31st update of 2021 on BlockTrades work on Hive software
![blocktrades update.png](https://images.hive.blog/DQmSihw8Kz4U7TuCQa98DDdCzqbqPFRumuVWAbareiYZW1Z/blocktrades%20update.png)
Below is a list of some of the Hive-related programming issues worked on by BlockTrades team during the past work period. I haven’t had time to check in with all our Hive developers this week, so this report will just focus on the devs I’ve been working with directly, and I’ll report on work done by other devs in my next report.
# Hive Application Framework: framework for building robust and scalable Hive apps
While running benchmarks of the HAF sql_serializer plugin over the past few weeks, I noticed that while the sql_serializer indexed most of the blocks very quickly, its performance was considerably slower once it dropped out of “massive sync” mode (where many blocks are processed simultaneously) into “single block” live sync mode. It also appeared that the sql_serializer was dropping out of massive sync mode earlier than it should, which could result in hundreds of thousands or even a million or more blocks being processed in this slower single block mode.
Benchmarks this week showed that the serializer can only process about 6.7 blocks/second on average in live sync mode, whereas in massive sync mode, it can process about 2300 blocks per second.

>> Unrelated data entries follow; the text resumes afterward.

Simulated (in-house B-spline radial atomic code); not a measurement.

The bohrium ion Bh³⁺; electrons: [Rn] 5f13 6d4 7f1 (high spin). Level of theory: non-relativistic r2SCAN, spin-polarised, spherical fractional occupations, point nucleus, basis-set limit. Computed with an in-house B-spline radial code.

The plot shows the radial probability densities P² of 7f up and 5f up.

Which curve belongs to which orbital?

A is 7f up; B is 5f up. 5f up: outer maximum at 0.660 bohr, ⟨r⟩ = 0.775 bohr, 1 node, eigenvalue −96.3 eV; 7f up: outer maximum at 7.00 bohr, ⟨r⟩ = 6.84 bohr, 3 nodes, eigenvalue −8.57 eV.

#### Live sync will always be slower than massive sync, but probably we can do better
Slower performance was expected in live sync mode, because this mode requires the sql tables to maintain several indexes and these indexes slow down the rate at which data can be added to the tables, but the magnitude of the slowdown was surprising (to me at least).
So one of the first things we’re looking at to improve this situation is optimizing live sync performance. I believe there’s a good chance that we can improve the speed of live sync mode considerably still, because the live sync coding so far was only focused on proper functional behavior.
But even if we get a 4x speedup in live sync performance, it is still much slower than massive sync mode, so we also need to reduce the amount of old blocks that get processed in live sync mode.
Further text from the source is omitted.